A review by Dorian Thompson


The third episode of Enterprise’s  second season, penned by X-Files great John Shiban, provided a wealth of character interaction and excitement.  While not Trip-heavy, “Minefiled” offered its audience a chief engineer who was smudged, exhausted, and devastatingly competent.   Mr. Shiban, ever perceptive when it comes to characterization, presented us with a less bellicose version of our favorite engineer.   Too busy overseeing and directing repairs to Enterprise, badly damaged by a mine, Trip appears calm and wholly in control (working with T’Pol rather than against her) during the lion’s share of this week’s episode.  In short, I liked him and I liked Minefield a great deal for other reasons which, oddly enough, reflected well on Mr. Tucker in his absence.

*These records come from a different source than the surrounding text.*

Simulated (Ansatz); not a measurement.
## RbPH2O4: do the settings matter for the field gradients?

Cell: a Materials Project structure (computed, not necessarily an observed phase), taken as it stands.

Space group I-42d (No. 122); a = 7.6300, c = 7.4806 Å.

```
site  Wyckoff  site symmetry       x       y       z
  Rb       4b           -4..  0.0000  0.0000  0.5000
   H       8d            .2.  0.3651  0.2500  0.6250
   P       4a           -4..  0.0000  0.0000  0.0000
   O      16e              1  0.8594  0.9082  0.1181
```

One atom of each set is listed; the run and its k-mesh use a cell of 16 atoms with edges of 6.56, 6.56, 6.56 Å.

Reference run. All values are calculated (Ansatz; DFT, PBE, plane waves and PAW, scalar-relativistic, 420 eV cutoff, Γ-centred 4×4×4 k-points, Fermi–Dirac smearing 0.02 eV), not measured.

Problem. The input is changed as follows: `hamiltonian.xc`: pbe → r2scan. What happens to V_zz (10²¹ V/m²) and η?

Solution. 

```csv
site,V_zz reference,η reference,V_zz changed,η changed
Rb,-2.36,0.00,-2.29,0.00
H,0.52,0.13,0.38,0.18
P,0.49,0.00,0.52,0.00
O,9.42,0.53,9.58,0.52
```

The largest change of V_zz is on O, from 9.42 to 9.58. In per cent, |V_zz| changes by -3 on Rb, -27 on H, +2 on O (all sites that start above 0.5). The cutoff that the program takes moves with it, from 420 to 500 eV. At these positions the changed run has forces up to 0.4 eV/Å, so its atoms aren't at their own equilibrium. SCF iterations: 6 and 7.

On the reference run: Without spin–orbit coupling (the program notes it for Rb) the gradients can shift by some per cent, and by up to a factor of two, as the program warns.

“Minfield” begins with a visibly nervous Lieutenant Reed (who’s been invited to breakfast by the captain) straightening his collar before entering Archer’s ready room.   Incredulous at the notion that his captain has invited him solely for the purpose of sharing a casual meal, Malcolm clumsily rebuffs Archer’s attempts to engage him in conversation about sports and such.   Much as Archer tries to establish an easygoing rapport with Malcolm reminiscent of the one he shares with Trip, he is unsuccessful.  Fortunately their tense meeting is cut short by a call from the bridge:  Enterprise’s sensors have located a new planetary system.  Once on duty, Archer orders that a landing party be sent to the surface of the newly discovered volcanic planet.  Suddenly, a savage explosion (which decompresses eight departments and throws Hoshi to the floor of the bridge) rocks the port side of the saucer.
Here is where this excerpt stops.